Oh hey, guess what? The House has NEPA on the chopping block again. Shocker, right? This time it’s courtesy of the “Federal Lands Jobs and Energy Security Act.” Who comes up with these names!? While the bill purports to streamline the permitting process for energy projects on public lands…it doesn’t. In addition to NOT fixing the problem—which is apparently a slow permitting process-- the legislation undermines the National Environmental Policy Act’s (NEPA) environmental review process by stifling public participation, limiting government transparency, and interfering with judicial review.
The bill language is always framed so nicely at the outset. Blah blah blah… we should do the economy a solid by fostering development within our domestic energy sector (hey great idea!) blah blah blah… in conclusion, destroy the environment (whoa…settle down now!). Look, we, too, look towards a healthy and growing domestic energy sector to reinvigorate our economy, however we believe that this ideal is inextricably connected to a responsible, productive, and sustainable use of our environment.
In case you’ve missed the memo: NEPA is awesome. In the federal decision-making process, NEPA gives the public a seat at the table, and the chance to use it effectively, by bringing impacts and options out into the open. In many cases, NEPA gives citizens their ONLY opportunity to voice concerns about a project's impact on their community. And because informed public engagement often produces ideas, information, and even solutions that the government might otherwise overlook, NEPA leads to better decisions -- and better outcomes -- for everyone. Like I said… awesome.

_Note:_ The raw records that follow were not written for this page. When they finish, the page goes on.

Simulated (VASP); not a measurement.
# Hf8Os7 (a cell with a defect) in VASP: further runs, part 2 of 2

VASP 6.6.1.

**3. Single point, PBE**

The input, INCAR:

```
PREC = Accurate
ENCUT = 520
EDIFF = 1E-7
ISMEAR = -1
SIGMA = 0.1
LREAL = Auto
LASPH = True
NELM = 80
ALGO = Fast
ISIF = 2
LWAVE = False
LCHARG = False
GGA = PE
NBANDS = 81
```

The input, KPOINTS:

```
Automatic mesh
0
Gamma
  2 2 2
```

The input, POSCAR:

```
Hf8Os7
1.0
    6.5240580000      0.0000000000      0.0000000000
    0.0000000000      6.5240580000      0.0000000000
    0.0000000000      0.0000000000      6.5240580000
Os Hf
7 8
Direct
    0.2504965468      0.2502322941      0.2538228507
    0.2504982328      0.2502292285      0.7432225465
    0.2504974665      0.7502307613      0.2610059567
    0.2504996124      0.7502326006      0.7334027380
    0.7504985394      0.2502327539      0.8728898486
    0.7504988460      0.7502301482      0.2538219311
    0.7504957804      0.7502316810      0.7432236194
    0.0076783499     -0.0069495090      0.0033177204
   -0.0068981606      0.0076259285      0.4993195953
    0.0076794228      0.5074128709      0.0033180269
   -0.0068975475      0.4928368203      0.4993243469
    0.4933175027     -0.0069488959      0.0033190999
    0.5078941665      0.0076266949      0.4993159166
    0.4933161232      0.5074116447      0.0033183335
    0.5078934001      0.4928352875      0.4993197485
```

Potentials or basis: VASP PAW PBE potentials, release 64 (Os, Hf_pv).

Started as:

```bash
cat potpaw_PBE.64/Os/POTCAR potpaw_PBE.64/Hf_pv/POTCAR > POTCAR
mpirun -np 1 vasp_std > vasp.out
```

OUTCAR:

H.R. 1965 undermines NEPA by substantially interfering with the public’s role in federal decision-making. Establishing arbitrary deadlines and enforcing documentation fees ($5,000 up front) for individuals wishing to protest a leasing decision is undemocratic and will limit the collaboration, community buy-in, and well-informed decision-making that NEPA, when used properly, encourages. When coupled with the “default approvals” in H.R. 1965, arbitrary timelines not only weaken environmental review, but will also lead to increased litigation, delays, and a greater number of permit denials as agencies will be forced to deny projects for which adequate analysis cannot be completed within the given timeframe. Oh, and judicial review?? NOT ON H.R. 1965’s WATCH! This bill places outrageous constraints on venue, the filing period, the standard of review, injunctive relief, and eliminates attorney fees under the Equal Justice Act. Ridiculous, right?
As it reads, H.R. 1965 prioritizes oil and gas interests over stewardship of public land through federal agency manipulation. This legislation prevents citizens and local and state governments from exercising their rights to administratively challenge agency decisions, and it renders NEPA ineffective in protecting our health, our land, and our environment from reckless development. Please let your representatives know that you’d like them to protect your right to participate in the management of public lands. Tell them that they can start by opposing this damaging piece of legislation.